Monday, July 19, 2010

Cars with the right character

How much thought do you put into your character's mode of transportation? If your hero or heroine lives in New York City, then the metro would make perfect sense...or maybe even a limosine or a taxi. Each one of those choices would paint a completely different picture of your character's character.

What if your main character owns a car or truck? Vehicles have character, and their character needs to match that of your hero or heroine. Got an alpha hero or heroine? Beta? You'd better believe there are alpha and beta vehicles out there. Cars have long reflected economic status, social status, and personality. Ownership could reflect anything from hobby and personal taste, to need. You know that single father hero with five kids? I see a stationwagon or minivan in the picture. The european billionaire? A Maserati, perhaps.

You get the idea. In Just Breathe by Susan Wiggs, her heroine discovers her husband with another woman. She'd spent her marriage adapting to who he was and trying to make him happy. When she leaves him, one of the first things she does is trade in his GTO for a little, blue Mini Cooper. It was her way of saying 'screw you', I'm driving something that reflects who I am.

Linda Lael Miller's Texas McKettricks keep their expensive sports cars in a garage as big as the average house, but when they're truly in their element, they ride their horses...or their women. And man are they great riders -- I mean drivers -- Uh, back to cars.

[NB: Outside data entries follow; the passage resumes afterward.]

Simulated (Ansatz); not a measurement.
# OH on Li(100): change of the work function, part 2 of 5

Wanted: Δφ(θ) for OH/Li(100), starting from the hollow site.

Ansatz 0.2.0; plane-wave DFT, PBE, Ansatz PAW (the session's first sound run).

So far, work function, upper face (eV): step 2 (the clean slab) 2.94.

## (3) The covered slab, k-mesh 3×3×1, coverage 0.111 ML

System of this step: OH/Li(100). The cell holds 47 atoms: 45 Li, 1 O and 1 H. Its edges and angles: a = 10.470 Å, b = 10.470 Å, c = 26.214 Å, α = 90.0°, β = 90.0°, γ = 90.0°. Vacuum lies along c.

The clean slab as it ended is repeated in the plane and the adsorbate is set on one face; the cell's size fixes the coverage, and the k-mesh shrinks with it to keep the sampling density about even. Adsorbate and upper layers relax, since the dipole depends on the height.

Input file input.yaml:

I have one manuscript where it was important for the heroine to drive a hybrid car. In another manuscript, there's a distinct difference in what the hero and heroine drive. He's a small town firefighter in a big-ass, American truck, and she's perpetually moving from city to city, hence a fuel efficient, Japanese compact.

So what do your characters drive? Is your character's car big or small? Dirty or sparkling clean? Falling apart, vintage, or brand new? What do different vehicles represent to you in terms of character?


  1. Hey Rula, interesting! I try to think about every aspect of a character and mode of transport definitely comes into play. It depends on the location and of course the character. I can be another window into their souls or it can be used as a great story device. In the last few stories I've written the characters lived in big cities or it just wasn't important enough to highlight. Although, one of my heroes restored old cars and the heroine's father was a mechanic!

  2. I like the idea of the old car and the mechanic father. Sound like the set-up for some interesting dynamics. Can't wait until the story is out!